The person holding rank 113 in the university entrance exam in the field of mathematics was prevented from selecting a major because she is a Baha’i.


(Do you believe the government has the right to keep some people from getting higher education because of their religious beliefs? What is the government’s reason for this sort of encounter with Baha’is?)

Shadan Shirazi, the young Baha’i woman who earned ranking number 113 in the university entrance exam in the field of mathematics and technology this year, entered her personal information on the website of the University Evaluation Board on September 8th to learn about her chosen major. However, she later received a message instructing her to visit the Board’s office on Karim Khan Zand Avenue in Tehran.

While visiting this organization today, she wrote a letter to the Student Selection Committee and emphasized that her university admission was denied due to her religious beliefs. This occurred even though she was never asked about her beliefs at any stage of her application process.

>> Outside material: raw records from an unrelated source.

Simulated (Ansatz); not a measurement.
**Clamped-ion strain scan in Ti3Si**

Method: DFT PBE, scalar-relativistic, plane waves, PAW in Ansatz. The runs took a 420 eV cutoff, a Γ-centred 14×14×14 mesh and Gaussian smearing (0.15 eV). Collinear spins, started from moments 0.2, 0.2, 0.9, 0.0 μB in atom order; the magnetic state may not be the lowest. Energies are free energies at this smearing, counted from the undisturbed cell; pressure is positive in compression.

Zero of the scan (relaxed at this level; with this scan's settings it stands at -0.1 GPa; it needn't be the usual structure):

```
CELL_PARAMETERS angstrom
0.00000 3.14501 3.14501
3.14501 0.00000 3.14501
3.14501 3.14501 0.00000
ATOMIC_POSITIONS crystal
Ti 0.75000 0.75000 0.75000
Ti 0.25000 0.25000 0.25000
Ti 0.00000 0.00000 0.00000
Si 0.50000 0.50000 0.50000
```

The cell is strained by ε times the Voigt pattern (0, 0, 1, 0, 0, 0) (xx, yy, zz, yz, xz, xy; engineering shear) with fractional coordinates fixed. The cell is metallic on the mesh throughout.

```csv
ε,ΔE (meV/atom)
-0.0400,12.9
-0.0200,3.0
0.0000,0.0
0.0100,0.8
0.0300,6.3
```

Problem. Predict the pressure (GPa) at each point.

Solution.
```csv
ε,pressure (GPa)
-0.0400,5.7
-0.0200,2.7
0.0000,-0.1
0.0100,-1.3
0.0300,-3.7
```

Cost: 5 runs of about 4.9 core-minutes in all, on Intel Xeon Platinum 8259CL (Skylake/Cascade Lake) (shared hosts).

It is worth mentioning that this year Baha’is were prevented from entering universities just as they have been in previous years. Ruhieh Safajoo is another young Baha’i woman who was prevented from being given her rank from the very beginning; she was instructed to visit the office of the Evaluation Board in Karaj. Not only have her visits and inquiries to this office been left unanswered, but just like with the other Baha’i applicants, none of the visits have been recorded by employees of the Board.

This young Baha’i woman has turned her Facebook page to a virtual place to follow up on her right to education as well as that of her other Baha’i friends. After one of her fruitless trips to the Evaluation Board on August 17th, she wrote: “ I know that nothing will come from all my letters and my voice will not be heard…. However, I made a pact on my birthday, and I will stay true to it…. Please see me…. I am the one who has been deprived of education…. I am the one whose files were reviewed and written up during high school because I defended myself in face of profanity and humiliation…. I am the one whose father was imprisoned, charged with answering people’s questions about his religion…. I am the one whose brother was fired because he is a Baha’i…. Yes, I am the one whose mother was put in prison in her youth…. the one whose parents were deprived of education because they are Baha’is…. the one whose father had a hard time getting me a birth certificate because my name is the name of a historical Baha’i figure…. See me and hear my voice…. “


Prior to this, she had also written to Hassan Rohani and asked the president of the Islamic Republic to keep his promises: “ Dear Mr. Rohani, I am not asking you to allow my dismissed parents, brother, uncles, aunts and many cousins to return to universities. I am asking you only to allow me – out of my entire extended family – to earn a university education. This by itself would be enough for us to trust you and know that you are keeping your promise.”

It should be mentioned that the prohibition of the Baha’is from higher education is based on a February 25, 1991 ruling by the Supreme Council of the Cultural Revolution that excludes Baha’is from higher education in addition to employment in government agencies.

According to Article Three of this ruling, not only should Baha’is be prevented from registering at universities, but they should also be dismissed if they are identified as Baha’is after registration and during the course of their university education.